Reserve Bank announces decision to retain cash rate level
When it comes to buying a house, regardless of whether you're a first home buyer or looking into a property investment, the cash rate is a crucial aspect to take into consideration.
The Reserve Bank of Australia announced earlier this week (September 3) that the official cash rate would remain unchanged at a historically low 2.5 per cent, which has garnered a number of reactions from various housing industry bodies throughout the nation.
The Real Estate Institute of Australia's president, Peter Bushby, has praised the decision for retaining the cash rate so close to the election.
"Housing affordability is a real issue for Australians and first home buyers need an incoming Government to address this through a comprehensive housing policy," said Mr Bushby in a September 3 statement.
"Keeping interest rates low is essential not only for encouraging first home buyers into the market but it’s vital to further stimulate building activity and provide new jobs in the housing industry."
Mr Bushby went on to say that lower borrowing costs had been a crucial aspect for increasing housing affordability in the past, and had helped many people achieve mortgages and property ownership.
"As a result of the easing monetary policy, housing affordability in Australia has been improving slightly for the past two years and the proportion of income required to meet home loan repayments is at its lowest since the June quarter of 2003."
However, the housing construction industry has stated that while the lack of cash rate change is unsurprising, further change is necessary to sustain growth.

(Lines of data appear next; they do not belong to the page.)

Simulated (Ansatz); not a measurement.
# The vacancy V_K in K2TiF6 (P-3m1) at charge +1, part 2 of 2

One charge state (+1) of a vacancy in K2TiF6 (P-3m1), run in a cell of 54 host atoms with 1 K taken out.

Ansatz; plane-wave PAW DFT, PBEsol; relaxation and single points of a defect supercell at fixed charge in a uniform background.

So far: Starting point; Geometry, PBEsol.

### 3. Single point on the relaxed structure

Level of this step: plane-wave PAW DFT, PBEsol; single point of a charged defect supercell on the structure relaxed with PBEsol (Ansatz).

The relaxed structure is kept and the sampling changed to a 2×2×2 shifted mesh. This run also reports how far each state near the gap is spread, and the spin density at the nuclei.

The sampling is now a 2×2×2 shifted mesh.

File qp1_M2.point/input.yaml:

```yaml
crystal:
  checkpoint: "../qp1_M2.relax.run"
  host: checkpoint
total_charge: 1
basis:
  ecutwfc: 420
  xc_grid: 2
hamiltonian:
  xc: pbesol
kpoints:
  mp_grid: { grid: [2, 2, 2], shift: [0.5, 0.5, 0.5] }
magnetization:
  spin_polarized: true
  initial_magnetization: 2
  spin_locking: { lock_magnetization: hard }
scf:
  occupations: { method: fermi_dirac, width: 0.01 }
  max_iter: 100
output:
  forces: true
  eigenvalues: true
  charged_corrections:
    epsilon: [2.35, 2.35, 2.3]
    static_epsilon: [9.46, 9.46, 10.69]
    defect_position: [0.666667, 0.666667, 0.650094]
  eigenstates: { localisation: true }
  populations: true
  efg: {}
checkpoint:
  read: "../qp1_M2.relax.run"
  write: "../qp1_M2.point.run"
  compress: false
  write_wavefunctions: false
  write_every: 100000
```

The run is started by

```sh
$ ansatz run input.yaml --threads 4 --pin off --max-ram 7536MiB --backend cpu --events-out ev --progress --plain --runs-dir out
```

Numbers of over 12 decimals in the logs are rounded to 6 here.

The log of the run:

Harley Dale, chief economist for the Housing Industry Association, said further easing of the rates will continue to help the residential construction recovery heading into the future.
"A final round of interest rate cuts in late 2013 would coincide with a likely boost to household and business confidence following the federal election," said Mr Dale in a September 3 statement.
"That combination would help set the platform for a sustained recovery in new home construction and a turnaround in renovations investment."
Chief economist at Master Builders Australia, Peter Jones, said that the decision aligns with the recent string of market recovery, but further intervention is necessary to retain the gains made.
"The challenge facing the party elected on Saturday is also to implement policies to restore business and consumer confidence which has been missing for some time," said Mr Jones in a September 3 statement.
"The new government must immediately take action to get economic policy settings right and commence the process of kick starting increased growth, productivity and employment."